The Wall Street Journal reported that online brokerages are seeing record spikes in new accounts and trading activity in recent weeks. The authors argue that this trend is due in part to the industrywide move to zero-commission trading through platforms like E*Trade and Robinhood, and exacerbated by the fact that many individual investors have more time on their hands to trade as they work from home.
“Many are young and first-time traders confronting the first economic downturn of their professional lives. Yet with free trading at their fingertips and massive online communities with which to discuss trading ideas, many figure they have little to lose.”
Robinhood has amassed more than 10 million users since launching in 2015, with a median client age of 31. Nearly half of its users are first-time traders.
This article uses American data, where commission-free stock trading has been around for some time. Canada is slightly behind the times, but Wealthsimple Trade has seen a similar trend north of the border. Its clients are trading into this volatile market to a staggering degree.
This graphic shows the most traded stocks on Wealthsimple Trade this quarter. Aurora Cannabis led the way in January and February, before being overtaken by Air Canada at the end of March.
We tracked the most-traded stocks on Wealthsimple Trade this quarter and the results couldn’t be more appropriate for today. pic.twitter.com/p4sDN6r6JS
— Wealthsimple (@Wealthsimple) April 20, 2020
So what is going on here?
Obviously young investors have been drawn to the commission-free platform and they’re looking to hitch their wagon to the fortune of individual stocks that have either been hammered (Air Canada, Aurora Cannabis), or that have a compelling story (Shopify, Tesla).
But is this a new trend driven by more accessible stock trading platforms? Hardly.

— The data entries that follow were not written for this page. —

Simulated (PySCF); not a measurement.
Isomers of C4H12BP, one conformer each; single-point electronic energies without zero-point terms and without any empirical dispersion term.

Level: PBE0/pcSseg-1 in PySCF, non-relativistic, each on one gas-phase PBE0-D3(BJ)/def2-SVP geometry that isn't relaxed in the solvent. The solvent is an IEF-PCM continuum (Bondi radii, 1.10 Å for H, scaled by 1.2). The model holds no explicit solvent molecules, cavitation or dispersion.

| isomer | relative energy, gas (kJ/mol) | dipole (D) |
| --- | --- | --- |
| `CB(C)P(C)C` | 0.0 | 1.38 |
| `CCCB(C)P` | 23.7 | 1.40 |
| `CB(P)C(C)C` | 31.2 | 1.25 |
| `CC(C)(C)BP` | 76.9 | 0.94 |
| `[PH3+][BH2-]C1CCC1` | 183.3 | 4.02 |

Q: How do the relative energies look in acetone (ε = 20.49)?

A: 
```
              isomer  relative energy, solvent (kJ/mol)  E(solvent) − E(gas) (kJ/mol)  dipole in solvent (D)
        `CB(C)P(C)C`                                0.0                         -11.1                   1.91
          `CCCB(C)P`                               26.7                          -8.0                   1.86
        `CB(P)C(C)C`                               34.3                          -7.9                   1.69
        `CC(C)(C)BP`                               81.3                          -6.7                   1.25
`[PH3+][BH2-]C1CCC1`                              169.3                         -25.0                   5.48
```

For every story I’ve heard recently about investors losing their shirts trading oil ETFs, I can recall similar stories in the late 90s of investors day trading from their college dorm rooms and losing it all when the technology bubble burst.
Speculators at that time were not dissuaded by trading commissions – not with the allure of easy profits to be made on the latest internet stock.
I hope this is a chance for investors to learn some tough lessons about investing (betting) on individual stocks in hopes of turning a quick profit. After all, the worst thing that can happen to a young investor is to have early success trading stocks. It’s not a path to riches over the long term – but just a matter of luck and being in the right place at the right time.
Why I Chose Commission-Free Trading
I invested in individual stocks for years and had some success – mostly because I started trading in 2009 when stocks began their incredible bull market run. I came to my senses in 2015 and switched to index investing, due in no small part to some of my energy stock picks getting cut in half.
Back then, at $29 a trade, I’d sensibly save up at least $3,000 before pulling the trigger on a purchase. When commissions fell to $9.99, I felt more comfortable putting $1,000 to work at a time.
The way I see it, commission-free stock and ETF trades allow investors to put very small amounts into the market right away. And that’s a good thing. It’s what drew me to switch from TD Direct Investing to Wealthsimple Trade. Since then, I’ve bought as little as $100 worth of VEQT in my investment portfolio.
Commission-free trades have been a great evolution in the low cost, self-directed investing journey. It’s especially great for passive investors who invest in a portfolio of ETFs. We can add small amounts to our portfolio and invest right away. We can rebalance for free by selling the ETFs that have risen in value and buying more of the ones that are lagging behind.
But I can certainly see the pitfalls of commission-free stock trading. The barrier to entry is almost zero, making it easy and affordable for new investors to start trading. That can be a dangerous experience for a novice investor.
Most of these cautionary tales are aimed at new investors, but there’s also the core-and-explore cohort who can get caught up in trading stocks – especially when it’s free to do so.
A Wealth of Common Sense blogger Ben Carlson shared his not so common sense strategy of having what he called a fun portfolio. This is where he’d allocated 5 percent of his portfolio to picking stocks to “scratch an itch to take more risk”.
Some of the lessons learned from this ‘fun portfolio’ during the market crash was checking on the performance way too often (daily), and buyer’s remorse or second guessing market timing decisions.
These are just some of the reasons why, in the second edition of Millionaire Teacher, author Andrew Hallam removed “the 10% stock picking solution … if you really can’t help yourself” from his nine rules of wealth.
I’m all for lowering costs and making it easier for investors to trade. Sure, there are pitfalls to avoid when it comes to commission-free trading, but I’d argue that the positives outweigh the negatives in the big picture.
Trading commissions didn’t stop day-traders during the tech bubble, and didn’t stop speculators from trading distressed stocks during the great financial crisis in 2008.
Moreover, it’s unfair to paint this as a generational issue. Yes, young investors may be drawn to commission-free and mobile-only platforms like Wealthsimple Trade, but it’s not just Millennials who got burned trading cannabis stocks. Clients of mine in their 60s lost 95 percent of their non-registered investments betting on weed stocks.
My takeaway from this data is not to avoid commission-free trading platforms but for self-directed investors to stop gambling on individual stocks and instead invest in a low cost portfolio of ETFs.